The memory consumption has never been a problem for me. So, it's not something I've ever focused on.
Yep, I would say the stiffest competition for lnav is the old tools[1]. I would just hope folks could have an open mind and give "new" things a chance (although lnav has been on github for 17 years).
Speaking as the author, I too wish it was written in Rust. But, I started it in 2007 when I needed to get practice with C++ for work. At this point, there's so much code in lnav, rewriting would be a long process. There are some sub-components[1] that are written in Rust though.
A new project called logana[2] is written in Rust and is headed in a good direction. Use/contribute to that if you're really interested.
Just so we're clear, this was more or less a joke!
As far as I'm concerned, lnav is just fine as it is. There's no urgent need to rewrite it.
Why I wrote the comment:
I saw the headline, checked out the website, and thought to myself, “Hey, cool—a new handy tool.”
As is typical for “cool new and handy tools,” these are usually written in Rust these days ;)
That’s why I was “disappointed” (not really).
I didn’t realize until later that lnav was created in 2007.
Again: the tool is great, thanks and kudos to tstack for the work.
Super useful tool but need to be aware that this is reading potentially untrusted input (e.g. in the case of http request logs) and written in c++, so a possible attack vector. I use lnav where I trust the logs, but do wish a safe implementation existed.
"Memory safe" means that there are no memory safety issues. One of the most critical areas targeted by exploits is just gone. And this in turn leads -- according to the numbers published by Google -- to a severe reduction of exploitable issues.

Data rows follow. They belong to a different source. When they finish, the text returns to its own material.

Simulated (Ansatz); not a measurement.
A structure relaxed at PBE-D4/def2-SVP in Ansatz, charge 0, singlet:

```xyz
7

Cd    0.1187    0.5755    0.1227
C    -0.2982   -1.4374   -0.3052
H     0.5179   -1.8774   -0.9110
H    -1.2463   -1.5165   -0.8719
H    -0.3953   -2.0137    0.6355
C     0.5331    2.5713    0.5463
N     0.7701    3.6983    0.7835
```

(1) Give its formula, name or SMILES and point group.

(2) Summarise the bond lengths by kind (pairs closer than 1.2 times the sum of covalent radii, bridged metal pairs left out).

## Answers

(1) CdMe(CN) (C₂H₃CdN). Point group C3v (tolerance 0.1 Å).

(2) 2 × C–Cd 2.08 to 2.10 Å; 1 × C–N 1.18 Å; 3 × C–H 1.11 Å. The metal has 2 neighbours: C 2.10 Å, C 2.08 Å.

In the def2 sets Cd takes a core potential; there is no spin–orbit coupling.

C++ means you can not know whether code is safe or not. That does not mean it is unsafe, but assuming it is is the only sane way to handle this. Incidentally this is exactly what browsers do: They typically require two out of these three to be true for any new piece of code: "written in a memory-safe languge", "sandboxed" and "no untrusted inputs". This blocks C++ from some areas in a browser completely.